ROANOKE TIMES

                         Roanoke Times
                 Copyright (c) 1995, Landmark Communications, Inc.

DATE: MONDAY, June 14, 1993                   TAG: 9306140180
SECTION: VIRGINIA                    PAGE: C-2   EDITION: METRO 
SOURCE: Associated Press
DATELINE: CHESAPEAKE                                LENGTH: Medium


MAN MAY BE 1ST TO BE EXECUTED WITHOUT APPEAL

A man who kept a journal of plans to seek revenge against a woman who accused him of sexual harassment could become the first Virginia inmate in modern times to be executed with no federal appeal.

Andrew J. Chabrol is scheduled to be strapped into the electric chair Thursday night at the Greensville Correctional Center for the July 1991 rape and murder of Melissa Harrington.

Chabrol's conviction and death sentence have been upheld by the Virginia Supreme Court, but his case has never had a hearing in any federal court.

While Chabrol would not be the first condemned man in the country to die while potential appeals remain, most death-row prisoners who decide against exhausting all their chances get at least one hearing before a federal judge.

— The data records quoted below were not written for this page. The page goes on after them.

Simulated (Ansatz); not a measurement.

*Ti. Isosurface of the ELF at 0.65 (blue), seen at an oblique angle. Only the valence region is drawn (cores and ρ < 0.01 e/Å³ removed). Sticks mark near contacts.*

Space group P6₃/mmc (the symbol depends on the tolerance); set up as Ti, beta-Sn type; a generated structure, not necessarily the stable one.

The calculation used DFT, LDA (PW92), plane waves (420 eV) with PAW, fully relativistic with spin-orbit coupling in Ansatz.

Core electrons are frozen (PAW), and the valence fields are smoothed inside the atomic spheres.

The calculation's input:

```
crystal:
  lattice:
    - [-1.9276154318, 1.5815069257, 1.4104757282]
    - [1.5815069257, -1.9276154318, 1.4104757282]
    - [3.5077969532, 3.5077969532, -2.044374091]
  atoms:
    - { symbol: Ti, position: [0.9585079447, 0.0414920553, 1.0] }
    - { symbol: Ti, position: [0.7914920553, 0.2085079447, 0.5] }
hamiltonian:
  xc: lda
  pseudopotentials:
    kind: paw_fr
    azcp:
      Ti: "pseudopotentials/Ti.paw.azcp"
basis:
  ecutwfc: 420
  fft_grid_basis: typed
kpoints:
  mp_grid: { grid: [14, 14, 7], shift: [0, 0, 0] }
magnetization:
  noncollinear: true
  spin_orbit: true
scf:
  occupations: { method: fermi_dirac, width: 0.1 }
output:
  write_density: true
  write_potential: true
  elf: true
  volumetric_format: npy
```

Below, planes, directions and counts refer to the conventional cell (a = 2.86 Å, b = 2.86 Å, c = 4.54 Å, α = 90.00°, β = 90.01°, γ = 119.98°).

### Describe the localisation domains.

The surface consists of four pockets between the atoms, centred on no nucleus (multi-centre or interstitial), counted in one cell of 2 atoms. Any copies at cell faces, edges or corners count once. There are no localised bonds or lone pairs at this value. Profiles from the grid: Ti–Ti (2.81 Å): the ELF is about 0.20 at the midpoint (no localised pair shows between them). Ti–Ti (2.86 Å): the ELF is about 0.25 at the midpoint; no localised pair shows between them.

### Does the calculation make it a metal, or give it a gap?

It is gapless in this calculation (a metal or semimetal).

In many cases, the U.S. Supreme Court is asked to review death sentences, although the court agrees to hear only a handful of capital cases.

Chabrol, 36, was a Navy officer and Harrington was in his command when he tried to develop a romantic relationship with her in 1990. But she rejected his advances - both were married - and complained to his superior.

Chabrol blamed her complaint for damaging his career and ruining his marriage. He left the Navy in January 1991 and began planning revenge, keeping a computer journal in which he referred to Harrington as "Nemesis."

After several months of trying, Chabrol learned where Harrington lived. He got another man, Stanley J. Berkeley, to help him abduct the woman from her Virginia Beach home while her husband was out of town, and they took her to Chabrol's house in Chesapeake.

Harrington was strapped to a bed and raped. When she tried to fight, her head was tightly wrapped in duct tape and she was strangled with a rope.

"I just went berserk," Chabrol testified at his trial, where he pleaded guilty. Berkeley was sentenced to three life terms on convictions of first-degree murder, rape and abduction.

Circuit Judge Russell Townsend Jr. called the crime "incomprehensible."

The state Supreme Court upheld Chabrol's plea and sentence in February.

The review was automatic and is done in all death penalty cases even though Chabrol said he did not want the sentence overturned. There is no automatic review of capital cases in federal court.

In the past, death row inmates occasionally have dropped appeals but had a change of heart as their execution date approached. Chabrol isn't likely to do that, said his attorney, William Brown.

"I think everybody that knows him understands that this is the decision he's made and that he has to be the one to change his mind," Brown said. "And I don't think there's any chance he's going to do that."

Chabrol has refused to give any interviews, said Wayne Brown, operations officer at the Greensville prison.

Appeals in capital cases typically run for years, with some executions coming a decade or longer after the crime was committed. If Chabrol is executed this week, it would mark Virginia's shortest time from crime to punishment in the modern death penalty era, said David Parsons, a spokesman for the state attorney general's office.

Frank Coppola dropped his appeals but got a brief federal hearing shortly before his August 1982 execution. That hearing came at the request of a lawyer who had represented Coppola, the first of 19 Virginia death row inmates who have been put to death since the Supreme Court allowed states to resume executions.

Anti-death penalty groups that often get involved in capital cases, such as the Virginia Coalition on Jails and Prisons, indicated they probably wouldn't intervene without Chabrol's consent.

"Mr. Chabrol has not sought out our assistance," said Barry Weinstein of the Virginia Post-Conviction Assistance Project in Richmond.

Gov. Douglas Wilder's office said Chabrol has not filed a request for clemency.

Chabrol believes that any appeal "probably would not be worthwhile," said attorney Brown. "And why sit on death row that long? He's made his decision already."